Justice Anderson caps career focused on world missions
Posted on May 28, 1998 | by Karen Varnedoe
FORT WORTH, Texas (BP)--Whether he is called “Mr. Missions” or “Uncle Justo,” Justice Anderson is described by his colleagues as a man who has humbly laid big footprints across Southwestern Baptist Theological Seminary and around the world.
After more than 50 years in Christian ministry, Anderson, director emeritus of Southwestern's World Missions Center and George W. Bottoms professor of missions, retired after the Fort Worth, Texas, seminary’s spring semester.
"Justice Anderson has brought a wholesome commitment, deep spirit and easygoing cheerfulness to the task of helping students understand the meaning of carrying the gospel to the ends of the earth," said Robert Garrett, director of the World Missions Center. "He has always had a narrowly focused mission but a breadth of methods, ideas and strategies that are believed and practiced by missionaries on every continent on the globe."
Anderson earned a bachelor of arts in 1950 and a master of arts in 1951 from Baylor University. He received a master of divinity in 1955 and doctor of theology in 1965 from Southwestern.
"I was 13 years old when I surrendered to special service, 17 years old when I was called to preach and 19 years old when I surrendered to pastoral ministry," Anderson recounted. "On a Saturday afternoon in Franklin, Texas, in 1955, my wife and I knelt on the living room floor of a two-story parsonage and made a commitment to seek an appointment to be foreign missionaries. It was the first time we took hands off and surrendered completely to the will of God."
The Andersons were missionaries to Argentina, from 1959-74, during which time he was professor of church history and homiletics at the International Baptist Theological Seminary in Buenos Aires. He also served as president of the Argentine Baptist Mission in 1965 and 1972; vice president of the Argentine Baptist Convention, 1962 and 1965; and interim president of the seminary from 1968-69.
After their return to the States, he served in several pastorates and interim pastorates in Texas, Oklahoma and Connecticut.
"My purpose in coming to Southwestern was to be a promoter of the missionary call, be an efficient teacher of missions and ultimately to start the World Missions Center," Anderson said.
"My dream was to set up the World Missions Center to integrate the three schools (theology, Christian education and music) and coordinate the missions phase of Christian service." The World Missions Center was founded in 1980.
"Anderson's most enduring legacy is the number of students and missionaries he has encouraged, guided and helped in the vast dimensions of their work," Garrett said.

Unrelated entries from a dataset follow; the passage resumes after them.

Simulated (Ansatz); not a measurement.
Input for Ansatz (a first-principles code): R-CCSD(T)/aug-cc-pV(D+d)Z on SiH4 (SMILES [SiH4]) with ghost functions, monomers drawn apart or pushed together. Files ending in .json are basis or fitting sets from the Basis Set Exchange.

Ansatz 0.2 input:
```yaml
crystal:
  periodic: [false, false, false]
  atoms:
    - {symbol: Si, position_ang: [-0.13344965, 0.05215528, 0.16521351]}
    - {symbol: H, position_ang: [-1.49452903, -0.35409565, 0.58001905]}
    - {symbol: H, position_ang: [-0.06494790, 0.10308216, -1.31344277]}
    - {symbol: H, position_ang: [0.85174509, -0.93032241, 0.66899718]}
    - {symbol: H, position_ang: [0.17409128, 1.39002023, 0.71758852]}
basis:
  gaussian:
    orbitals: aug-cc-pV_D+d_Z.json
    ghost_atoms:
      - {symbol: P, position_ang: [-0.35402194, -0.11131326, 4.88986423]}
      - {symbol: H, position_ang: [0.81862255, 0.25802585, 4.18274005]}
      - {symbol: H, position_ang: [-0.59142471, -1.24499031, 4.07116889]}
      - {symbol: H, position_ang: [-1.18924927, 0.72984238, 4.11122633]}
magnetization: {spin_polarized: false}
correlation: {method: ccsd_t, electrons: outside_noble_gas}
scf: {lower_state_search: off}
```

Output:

Anderson's publications include “A Manual of Homiletics in Spanish,” “A Study of Baptist Ecclesiology in Spanish,” “A History of the Baptists, Volumes I, II and III” (in Spanish), numerous articles in Spanish and English for theological journals and numerous book reviews and film reviews for missiological and theological journals.
"If spreading the gospel to the whole world is a requisite for the return of Christ, Justice and Mary Ann Anderson have done far more than their share in securing the imminent return of the Prince of Peace," said Southwestern's Bill Tolar, distinguished professor of biblical backgrounds and special consultant to the president.
In a recent address to new missionary appointees, Anderson gave four suggestions for successful service: 1) don't run from God's calling; it's the safest, happiest, most fulfilling place for you and your family; 2) plan to stay all your life where you are, but be ready and sensitive for surprises from God you do not seek; 3) don't run ahead of God's calling; it gets frustrating and frightfully lonely trying to do it by yourself; and 4) run with God down avenues of exciting service.
Anderson compared his missionary journey to a World War II bombardier song: “We're coming in on a wing and a prayer, what a show, what a fight, boy, we really hit our target tonight.”
"Opposition is out there," Anderson said, "but satisfaction is when we hit our target. Hit your target, let God have his way and experience the enjoyment of fulfilled service."